Syrian rebels 'shoot down fighter jet'
State television says plane crashed in Deir Ezzor due to technical problems as fighting rages in Damascus and Aleppo. An Al Jazeera exclusive: Rebels fight to maintain control over a key supply route to Aleppo Syrian rebels claim that they have shot down a government warplane in the eastern province of Deir Ezzor. "The rebels shot down the plane and captured its pilot," the Local Co-ordination Committees (LCC) activist network said on Monday.
The LCC posted videos on Youtube that they allege is of the jet being downed, and then another of the plane's pilot giving a statement. Al Jazeera cannot verify the content of the videos. The state news channel Syria TV said the plane crashed due to technical problems during a "regular training mission" and a search party was under way.
Regime pilot being interrogated by FSA
State news agency SANA said the pilot had ejected from the plane before it crashed. Speaking to Al Jazeera, Ammar Waqqaf, from the Syrian Social Club, a London-based group supporting President Bashar al-Assad, said the Syrian government remained "fairly stable". "We've seen today a loss of an air plane, whether for technical reasons or whether it was really shot down, we don't know," said Waqqaf.

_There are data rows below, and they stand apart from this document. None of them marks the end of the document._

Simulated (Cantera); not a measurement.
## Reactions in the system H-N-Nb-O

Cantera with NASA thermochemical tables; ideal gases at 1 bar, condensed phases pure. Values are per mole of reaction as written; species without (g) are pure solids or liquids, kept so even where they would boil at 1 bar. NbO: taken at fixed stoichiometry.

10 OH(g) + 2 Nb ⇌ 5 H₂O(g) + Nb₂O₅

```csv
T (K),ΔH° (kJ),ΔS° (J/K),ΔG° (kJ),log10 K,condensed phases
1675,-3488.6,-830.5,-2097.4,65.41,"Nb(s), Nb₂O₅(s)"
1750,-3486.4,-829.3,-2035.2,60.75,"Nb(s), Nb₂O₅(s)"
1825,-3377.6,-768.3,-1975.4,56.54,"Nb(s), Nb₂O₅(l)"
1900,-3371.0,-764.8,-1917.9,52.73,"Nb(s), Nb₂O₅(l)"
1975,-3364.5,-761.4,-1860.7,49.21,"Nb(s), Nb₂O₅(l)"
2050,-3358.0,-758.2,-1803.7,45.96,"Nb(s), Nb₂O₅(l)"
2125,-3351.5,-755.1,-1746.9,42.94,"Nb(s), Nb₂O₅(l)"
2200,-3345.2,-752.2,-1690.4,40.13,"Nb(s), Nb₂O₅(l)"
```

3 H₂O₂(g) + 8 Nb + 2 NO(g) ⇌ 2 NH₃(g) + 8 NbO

"The army is pretty much in tact. They're carrying out operations against the insurgency." He dismissed a wave of recent defections as "some defections hat have been orchestrated, most probably, by some sort of covert intelligence operations".
'Shops raided'
On the outskirts of Damascus, the capital, shells struck rebel strongholds from before dawn on Monday. Activists said more than 45 people, including 36 civilians, had been killed in the past 48 hours in the area. Security forces reportedly arrested at least 21 people as they raided houses and shops in the centre of Damascus on Monday.
The Syrian Revolution General Council, a network of activists on the ground, said that armed forces had broken down the doors of shops that had closed in a show of defiance against the regime. Activists said the raid was the biggest operation of its kind in the city since the launch of the uprising against Assad's regime in March last year.
Rami Abdel Rahman, of the UK-based Syrian Observatory for Human Rights, said: "This is not the first time there have been raids in central Damascus, but this is the first time something like this has happened on such a large scale." Security forces also swept into a graveyard "under the pretext of searching for weapons", he said.
The group also reported that several houses had been burned in Basateen al Mezzah, in the capital, and that there were additional clashes in the outskirts of Damascus outskirts, where armed rebels were able to destroy some heavy military vehicles. Fighting also raged in the city of Aleppo, with rebels seeking to establish a strategic foothold in the north.
Clashes were reported in the southwestern district of Salaheddin, from which rebels fled last week, but has seen continued clashes. Syrian troops were advancing on the southwestern rebel stronghold of Sukari, security sources said. Activists on Sunday said "communications of all forms" were cut in most of Aleppo city and its suburbs.